An Ode to Remaining Broken: In a New York State of Mind
© 2007 Rabbi Menachem Creditor
What can you possibly do when the words “New York” can bring you to both your warmest childhood memories and to your hardest moment of life?
Cars lined up in the street all the way down Broadway, people aching to give blood, give anything. No cell phone reception. Suddenly it’s 9/11, and you’re simply never going to be again who you were just this morning. This incredible pain. If you were “there” the shattered soul you own can break down looking at a policeman’s badge, a fireman’s hat, a person’s face, a lost father’s picture held by a child.
How quickly we forget, and how hard it is to find anyone who understands. YouTube is full of the videos from “The Concert for New York,” full of the faces of the audience, still raw and reeling from rupture. Even Billy Joel seems to be working hard to get back into his New York State of Mind. The music is a strained roar – a conscious refusal to die.
Here I sit in Berkeley on November 18, 2007 – and I’m suddenly back in Manhattan on September 11, 2001, scared, wondering where my wife is. Praying my sister is okay. Wondering what happened to the world. Smelling the smoke. Wishing it weren’t so. Leading Mincha and screaming the “blessing against enemies” so hard it hurt.
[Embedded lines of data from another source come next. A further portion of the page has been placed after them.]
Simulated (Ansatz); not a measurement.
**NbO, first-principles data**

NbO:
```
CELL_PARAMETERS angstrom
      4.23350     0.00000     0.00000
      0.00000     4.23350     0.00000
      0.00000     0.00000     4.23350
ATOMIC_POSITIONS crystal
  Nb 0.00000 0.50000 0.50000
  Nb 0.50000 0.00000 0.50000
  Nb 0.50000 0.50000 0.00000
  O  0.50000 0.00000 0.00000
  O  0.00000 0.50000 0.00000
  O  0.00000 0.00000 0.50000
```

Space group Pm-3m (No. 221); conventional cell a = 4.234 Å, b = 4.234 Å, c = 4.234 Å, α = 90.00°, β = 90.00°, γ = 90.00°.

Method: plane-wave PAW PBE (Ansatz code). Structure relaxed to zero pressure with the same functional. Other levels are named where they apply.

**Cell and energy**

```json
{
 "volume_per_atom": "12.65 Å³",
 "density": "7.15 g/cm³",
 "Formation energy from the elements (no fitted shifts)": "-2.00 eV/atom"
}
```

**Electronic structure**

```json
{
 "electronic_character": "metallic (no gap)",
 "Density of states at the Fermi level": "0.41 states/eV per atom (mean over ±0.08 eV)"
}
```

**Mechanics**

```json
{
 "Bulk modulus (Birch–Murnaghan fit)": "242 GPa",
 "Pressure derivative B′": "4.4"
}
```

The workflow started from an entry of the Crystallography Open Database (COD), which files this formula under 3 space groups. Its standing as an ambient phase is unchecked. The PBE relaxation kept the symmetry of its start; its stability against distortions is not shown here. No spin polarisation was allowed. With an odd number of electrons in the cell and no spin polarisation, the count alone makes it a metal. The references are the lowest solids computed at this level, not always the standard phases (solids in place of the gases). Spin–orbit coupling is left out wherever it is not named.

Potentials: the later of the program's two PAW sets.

There are moments in which comfort comes. But there are also moments that are inescapable, where aloneness permeates every pore. The broken city resonates in mythic proportion – and living in the moment means not feeling the distance of time or space, re-entering the encounter and breaking, willing or not.
Seeing the stained sky, flying over Ground Zero and looking into the pit – in perhaps the same way that the birth of a child is an eternal moment, all these experiences are eternal.